DEPARTMENT OF COMPUTER SCIENCE
FITE7410 Financial Fraud Analytics
First Semester, 2024-2025
Assignment 1 – Exploratory Data Analysis (EDA)
(Due Date: 11 Oct, 2024 (Fri) 23:59)
Assessment Criteria:
· Plagiarism: Please follow the guidelines laid down by our department.
· You are allowed to discuss the assignment with your classmates, however, you should submit your individual work. Any direct copy and paste is PROHIBITED and would be considered as PLAGIARISM.
· Assignments would be marked based on the logic, presentation and understanding of the problem; not only on accuracy.
· LATE PENALTIES: 50% of assignment marks will be deducted for late submissions. 0 marks if the submission is later than 2 weeks.

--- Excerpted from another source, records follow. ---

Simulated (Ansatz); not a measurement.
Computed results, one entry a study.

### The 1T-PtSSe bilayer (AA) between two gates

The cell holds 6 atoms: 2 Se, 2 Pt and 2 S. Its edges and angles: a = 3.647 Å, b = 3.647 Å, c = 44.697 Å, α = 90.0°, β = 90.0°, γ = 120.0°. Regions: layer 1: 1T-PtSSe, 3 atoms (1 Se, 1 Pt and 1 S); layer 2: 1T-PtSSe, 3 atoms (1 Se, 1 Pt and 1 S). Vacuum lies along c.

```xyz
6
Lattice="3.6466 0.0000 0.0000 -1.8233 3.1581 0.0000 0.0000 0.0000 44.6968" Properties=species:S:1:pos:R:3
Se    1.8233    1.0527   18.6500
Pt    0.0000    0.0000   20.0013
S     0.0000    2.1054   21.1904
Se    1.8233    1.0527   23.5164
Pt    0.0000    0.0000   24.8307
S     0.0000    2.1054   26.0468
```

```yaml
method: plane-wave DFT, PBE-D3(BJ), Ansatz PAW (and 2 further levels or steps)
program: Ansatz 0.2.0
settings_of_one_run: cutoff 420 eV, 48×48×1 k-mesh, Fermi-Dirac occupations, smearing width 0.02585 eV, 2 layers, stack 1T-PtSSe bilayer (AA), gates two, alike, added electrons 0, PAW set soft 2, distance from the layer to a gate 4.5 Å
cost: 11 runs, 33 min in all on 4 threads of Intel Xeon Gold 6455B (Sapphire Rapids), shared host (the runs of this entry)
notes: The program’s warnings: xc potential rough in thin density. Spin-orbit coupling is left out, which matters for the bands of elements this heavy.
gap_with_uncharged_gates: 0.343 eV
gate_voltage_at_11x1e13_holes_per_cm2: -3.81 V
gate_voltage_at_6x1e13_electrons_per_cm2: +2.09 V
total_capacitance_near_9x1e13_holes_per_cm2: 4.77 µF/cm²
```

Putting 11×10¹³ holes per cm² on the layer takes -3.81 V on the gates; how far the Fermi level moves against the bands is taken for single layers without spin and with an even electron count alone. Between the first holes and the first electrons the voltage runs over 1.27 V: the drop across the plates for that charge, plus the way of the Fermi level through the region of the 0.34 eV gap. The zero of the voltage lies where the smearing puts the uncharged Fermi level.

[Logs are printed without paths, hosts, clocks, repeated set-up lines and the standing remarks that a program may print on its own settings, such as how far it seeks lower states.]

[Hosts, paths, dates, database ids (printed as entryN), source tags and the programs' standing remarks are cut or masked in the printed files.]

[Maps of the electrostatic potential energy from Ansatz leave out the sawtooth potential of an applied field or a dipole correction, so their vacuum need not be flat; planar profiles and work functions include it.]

Objectives of this assignment:
· Perform. data cleaning and preparation.
· Explore and visualize the data to identify patterns and trends.
· Engineer new features based on domain knowledge or insights from EDA.
· Prepare a report summarizing the findings from EDA.
Instructions of this assignment:
1. (50%) Exploratory Data Analysis
a. Use the provided dataset for the mini-case study.
Download the dataset (A1_data.csv) from Moodle, which is a modified version of IEEE-CIS Fraud Dataset.
b. Using the R package, conduct exploratory analysis of the dataset downloaded.
· Identify and handle missing values, outliers, and inconsistencies, if applicable.
· Explore the distribution of features (e.g. univariant, bi-/multi-variant analysis) using histograms, box plots, scatter plots, correlation plots, etc.
· Create new features that may be relevant for fraud detection.
NOTE: A sample R script. is provided, but you still need to complete the program. Or you can build the model by yourselves and use whatever library you like.
2. (50%) Write a short report on the following:
a. Describe the dataset based on the EDA result, including:
· A description of the data cleaning and preparation process.
· Visualizations of the data, with clear labels and explanations.
· A discussion of the key findings from EDA, including insights and potential hypotheses.
· A description of the engineered features and their rationale.
NOTE: The short report should consist of a main body of maximum 2-3 pages, focusing on your analysis and insights. Additional figures and diagrams can be included in a separate Appendix to support your report.
3. Submission on Moodle:
a. R language script.
b. A pdf version report
NOTE: Report submissions will be checked for similarity using Turnitin.